To all that Tommy Lasorda has been called in the last two days, add this: He was a matchmaker between two sets of people that really did like each other.

Upon the news of Lasorda’s death Friday at age 93, John Traub was quick to remind that the Hall of Fame manager was the main actor in reuniting this city and his beloved Los Angeles Dodgers.

The short version: The Albuquerque Dukes franchise that Lasorda managed to a Pacific Coast League title in 1972 had been sold and left after 2000. No Triple-A baseball graced the Duke City in 2001 and 2002 before the shiny new Isotopes franchise came to play in a shiny new Isotopes Park in 2003.

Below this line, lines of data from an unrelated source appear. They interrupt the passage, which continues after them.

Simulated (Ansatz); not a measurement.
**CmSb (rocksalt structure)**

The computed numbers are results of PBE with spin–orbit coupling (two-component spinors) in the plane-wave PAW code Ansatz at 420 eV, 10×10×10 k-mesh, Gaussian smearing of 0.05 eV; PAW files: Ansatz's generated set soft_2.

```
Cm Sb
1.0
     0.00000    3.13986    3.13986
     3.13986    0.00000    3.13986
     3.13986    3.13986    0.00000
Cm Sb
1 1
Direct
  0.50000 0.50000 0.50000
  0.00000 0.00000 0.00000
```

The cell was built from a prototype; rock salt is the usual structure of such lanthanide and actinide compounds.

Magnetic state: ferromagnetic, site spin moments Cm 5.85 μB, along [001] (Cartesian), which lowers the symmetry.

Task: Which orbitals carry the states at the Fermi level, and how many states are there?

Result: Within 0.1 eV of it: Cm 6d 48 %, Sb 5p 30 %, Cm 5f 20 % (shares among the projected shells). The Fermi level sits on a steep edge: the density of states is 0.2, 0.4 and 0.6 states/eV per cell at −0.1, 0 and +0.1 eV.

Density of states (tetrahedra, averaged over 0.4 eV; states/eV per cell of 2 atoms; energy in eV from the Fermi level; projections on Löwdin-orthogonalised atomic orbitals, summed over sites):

That affiliation, however, wasn’t with the Dodgers but with the then-Florida Marlins.

At spring training in 2006, Traub, then as now the Isotopes general manager (he since has added the title of vice president), ran into Lasorda in Vero Beach, Fla. With the Isotopes planning to host the 2007 Triple-A All-Star Game, Traub wanted Lasorda to bring his larger-than-his-midsection personality and countless funny stories to be the keynote speaker at the All-Star Game luncheon. Traub sweetened the offer by making Lasorda the first inductee to the Albuquerque Pro Baseball Hall of Fame, which is a franchise project.

“He committed to doing it, we exchanged phone numbers and we talked a few times,” Traub said Friday. Soon, Lasorda visited Isotopes Park, at the same site he used to manage the Dukes at what was the Albuquerque Sports Stadium. Or we should say, the same footprint, but made by much, much nicer footwear.

Lasorda then “went back and told (the Dodgers), ‘we need to be in Albuquerque,'” Traub recalled Friday.

That started the old 108-stitch ball rolling, because Lasorda’s influence upon the Dodgers continued well past his retirement as a manager, his role primarily as adviser and ambassador.

It worked well. Name any other Hall of Famer, particularly one who wasn’t a star player, more readily identifiable with just one baseball franchise in its history. I’ll wait.

Anyway, that brought the Dodgers back for six more fun years (2009-14) in Albuquerque, where from here, it looks a plurality of fans still call Los Angeles their favorite team.

Lasorda made his speech at the 2007 All-Star Game, was here when the Isotopes announced Tim Wallach as manager for the 2009 season, and made appearances three times a season, Traub estimates, to be with his extended Dodgers family.

Whether at early batting practice, speaking to the crowd before first pitch, signing countless autographs and posing for countless photos, or getting to know players, many of whom wouldn’t make it to the big leagues, he became as familiar as a favorite piece of furniture – if furniture could entertain.

His stories were legendary, if often retold. A quick search of Journal archives reveal three of our reporters relayed this one:

“When I was here (in 1972), I tell people, if they dropped a bomb on the middle of Downtown, it wouldn’t have done $40 worth of damage,” would go Lasorda’s account – never accounting, apparently, for inflation. He’d then add how Albuquerque has grown and beautified.

“Obviously you can say anything about his being a baseball ambassador, but he was just as enthusiastic, and as real in private, at dinner, when I was driving him somewhere,” Traub said.

Alas, if we need a passing to remind us, nothing lasts forever. At a certain point, Dodgers ownership (at least a faction thereof) decided it wanted to own its Triple-A team. This one wasn’t for sale, and now the World Series champions call their Triple-A home Oklahoma City.

And since 2015, the Isotopes are with the Colorado Rockies in a marriage that seems more pragmatic, if not as romantic.

The stories about, and told by, Lasorda, could fill a Journal sports page of course. One of Traub’s favorites centers on a 2010 Isotopes game, before which Lasorda spoke to the crowd from the mound. Predictably, he talked a lot and ran long, which for some reason makes nervous those who put on baseball games.

In the meantime, Joyful Noise, a red-and-white clad women’s chorus assigned to sing the national anthem, was set up near the backstop and ready to begin singing as soon as Lasorda stopped talking.

And when he did, they did. But instead of walking off the field, he walked over to them, positioned himself front and center, and joined the chorus. There’s YouTube video of it – we will link to it below – in which you can’t see him but you definitely can hear him.

Operatic he’s not, but he sings loudly, proudly, making a joyful noise that distinctly was Tommy Lasorda’s.